In short, all the datasets capture coherent temporal behaviors, despite the spread in their magnitudes. We emphasize that this study is centered on the fluctuation patterns rather than the magnitude itself. Therefore, the above evidence justifies the use of the OYB dataset in the following text. Meanwhile, in order to test whether results were robust to using a different dataset, all analyses have been repeated using the MEIC inventory.

2.3 Meteorological fields

The large-scale meteorological conditions are taken from Japanese 55-year Reanalysis (JRA-55) data, prepared by the Japan Meteorological Agency (Kobayashi et al., 2015; Harada et al., 2016). The variables analyzed include total column precipitable water, horizontal wind and temperature at pressure levels.

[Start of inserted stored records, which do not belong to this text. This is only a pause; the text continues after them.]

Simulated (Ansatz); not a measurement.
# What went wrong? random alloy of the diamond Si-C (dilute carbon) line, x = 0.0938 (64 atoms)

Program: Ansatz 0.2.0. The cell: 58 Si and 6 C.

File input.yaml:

3 General patterns of SO2 over China

3.1 Mean distribution

Based on 12 years of SO2 column data over China, Fig. 2a shows the spatial pattern of the long-term mean. Overall, SO2 distribution is of great inhomogeneity in China, with two maximum centers: one is the North China Plain (NCP for short), and the other is Cheng-Yu (CY) district in Southwest China. In particular, the SO2 amount in the NCP exceeds 1.2 DU. There are two essential causes responsible for high SO2 loading in the two areas. On the one hand, the combined effect of rapid economic and industrial development as well as population growth leads to a high degree of anthropogenic SO2 emission. Figure 2c and d show the emission strengths, defined as emitted SO2 per unit area, in each province based on OYB and MEIC, respectively. Note that in the rest of this paper, the terms “emission” or “emission amount” always refer to “per unit area emission”. It is obvious that the two regions release above 8.0 t km−2 SO2 per year, which is 3 times greater than the average level of China. Although OYB exhibits a smaller magnitude of emissions than MEIC, the spatial patterns in terms of relative difference across space are generally consistent. On the other hand, as shown in Fig. 2b, either of the two regions is surrounded or partly surrounded by mountains, which makes it difficult for the pollutants to dissipate.

In contrast, over the sparsely populated western part of China, low SO2 concentrations of less than 0.2 DU are observed, except over some provincial capitals. Since the western part of China is less affected by human activities, anthropogenic sources of SO2 are much smaller than natural emissions including emissions from terrestrial ecosystems and oxidation of H2S to SO2 (Wang, 1999). Between latitude 30 and 40 N, for example, the SO2 amounts over the eastern regions (110–120 E) are 6–12 times greater than western regions (80–110 E). In addition, note that the low-level SO2 columns in West China are subject to large uncertainties and the background correction is an important source of error. However, West China with weak SO2 signals/background SO2 is not the subject of the present work, since we mainly focus on highly polluted East China.

Besides the NCP and CY regions with the highest SO2 loadings, this study is also interested in the Yangtze River Delta (YRD) and Pearl River Delta (PRD), the other two economic mega-urban zones in China. These four identified hotspots NCP, CY, YRD and PRD are outlined in Fig. 2a and will be specially examined in the following discussion.

3.2 Seasonal cycle

The annual total is decomposed into the seasonal cycle, as shown in Fig. 3. In East China, about 35 % of the annual total is from winter, while SO2 in summer only accounts for 15 %; the remaining 50 % is almost equally divided into spring and autumn. Seasonal variations measured in the fractional contribution are similar within East China.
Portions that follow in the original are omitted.